|19 June 2005
Chinese tomb raiders leave little for archaeologists
Chinese archaeologists have said a cluster of elaborate tombs unearthed in China's northwest Shaanxi Province may be the most significant historical find in many years. Unfortunately, the archaeologists were not the first to find the tombs - grave robbers have left very little for historians to work with.
The 22 ancient tombs are all linked by tunnels or they have their own funeral pit. Chinese archaeologists said the tunnels in the tombs suggested the cemetery was reserved for high-ranking officials from the Western Zhou Dynasty (1100 BCE to 770 BCE). The Western Zhou Dynasty had a series of more than 10 kings, but their tombs have so far, never been found. And historical records and documents offer very limited information on the history of the Western Zhou Dynasty, which lasted some 300 years.

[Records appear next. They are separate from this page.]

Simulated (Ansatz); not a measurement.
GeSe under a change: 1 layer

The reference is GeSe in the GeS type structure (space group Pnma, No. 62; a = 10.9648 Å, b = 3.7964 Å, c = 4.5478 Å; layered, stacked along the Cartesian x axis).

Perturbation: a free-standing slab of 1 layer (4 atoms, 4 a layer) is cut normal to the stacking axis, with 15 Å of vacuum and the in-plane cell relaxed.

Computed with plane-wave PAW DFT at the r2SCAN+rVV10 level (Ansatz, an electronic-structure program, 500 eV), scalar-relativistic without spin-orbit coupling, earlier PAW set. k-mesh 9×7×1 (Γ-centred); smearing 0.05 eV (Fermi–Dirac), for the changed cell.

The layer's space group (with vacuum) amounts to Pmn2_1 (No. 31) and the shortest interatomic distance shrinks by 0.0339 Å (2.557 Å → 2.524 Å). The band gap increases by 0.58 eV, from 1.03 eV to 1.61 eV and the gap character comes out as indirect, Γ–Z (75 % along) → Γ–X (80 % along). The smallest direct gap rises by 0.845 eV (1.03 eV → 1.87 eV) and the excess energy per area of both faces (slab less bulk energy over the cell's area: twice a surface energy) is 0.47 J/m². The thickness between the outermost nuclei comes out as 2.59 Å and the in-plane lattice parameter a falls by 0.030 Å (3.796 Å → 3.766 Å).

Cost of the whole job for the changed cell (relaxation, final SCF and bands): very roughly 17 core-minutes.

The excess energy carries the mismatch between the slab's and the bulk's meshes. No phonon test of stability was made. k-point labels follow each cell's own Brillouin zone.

To protect the site, local authorities have banned any construction for 10 square kilometres around. Wang Zhankui, Head of Archaeological Excavation Team and Deputy Director of Shaanxi Provincial Archaeology Research Institute, said: "Such big tombs with four linking tunnels probably means it is a tomb of a king. Or maybe it could be someone of a slightly lower rank than the king, such as 'Zhou Gong' (the Premier). This is a significant discovery because we have never found a four-tunnel tomb of the Western Zhou Dynasty."
Unfortunately, archaeologists cannot be certain who occupied the tombs in this cemetery because they have all been looted. Wang added: "This is definitely a very sad situation, but there is nothing we can do, we are helpless. We can only work with what is left. The damage done over the years has been very severe." Over the past five years, it is believed that more than 100,000 ancient burial grounds in China have been looted by tomb raiders.